Farmers have always enjoyed some freedom regarding the waters draining their fields, but elimination of the Clean Water Rule by the proposed changes, would make it nearly impossible to regulate the increasing flow of nitrate and phosphate into the Great Lakes from agricultural sources. The citizens of Toledo should be outraged.
These roll-backs are said to be good for business. They are motivated by real estate developers, who want to have the fewest restrictions on how lands are managed. The mining industry is also lobbying for fewer restrictions, since mine tailings are often drained by first-order streams that would become free of regulations. The chemical industry would be free to dump wastes, including “forever” pollutants, into small streams that feed larger watercourses on their way to the sea. Short-term profits flow upstream to a few; unhealthy water flows downstream to the many.

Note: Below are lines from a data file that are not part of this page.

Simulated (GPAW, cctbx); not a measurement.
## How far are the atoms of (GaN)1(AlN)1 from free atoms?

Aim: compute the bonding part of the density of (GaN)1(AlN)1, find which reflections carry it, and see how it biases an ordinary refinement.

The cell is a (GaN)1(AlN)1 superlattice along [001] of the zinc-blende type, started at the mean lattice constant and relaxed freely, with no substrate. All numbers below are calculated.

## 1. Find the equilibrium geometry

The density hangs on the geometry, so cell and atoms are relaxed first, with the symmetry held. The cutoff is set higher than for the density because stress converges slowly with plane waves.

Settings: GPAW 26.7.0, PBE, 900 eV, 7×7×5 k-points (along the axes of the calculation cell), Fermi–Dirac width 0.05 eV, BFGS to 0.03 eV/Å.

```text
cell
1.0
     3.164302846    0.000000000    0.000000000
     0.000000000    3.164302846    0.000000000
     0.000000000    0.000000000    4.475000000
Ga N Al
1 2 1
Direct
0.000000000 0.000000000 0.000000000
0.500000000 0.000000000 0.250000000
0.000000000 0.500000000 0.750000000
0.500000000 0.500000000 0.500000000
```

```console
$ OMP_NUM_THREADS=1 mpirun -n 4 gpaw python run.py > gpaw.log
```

Importantly, once lost or polluted, headwater streams, floodplain habitats, and seasonal ponds are likely gone forever. The environmental degradation will last far beyond the Trump Administration, and cause future citizens to ask who got the benefits. We will have a chance to remember why this fall.
This role back will almost certainly increase the size of the dead zone in the Gulf, along with its associated ecological and financial losses. In addition to developers and mining interests, I’m sorry to say to the farming community also was strongly in favor of the role back. Renewed interest by municipalities in litigation over clean water may be the only path forward, at least until there is a change in administration.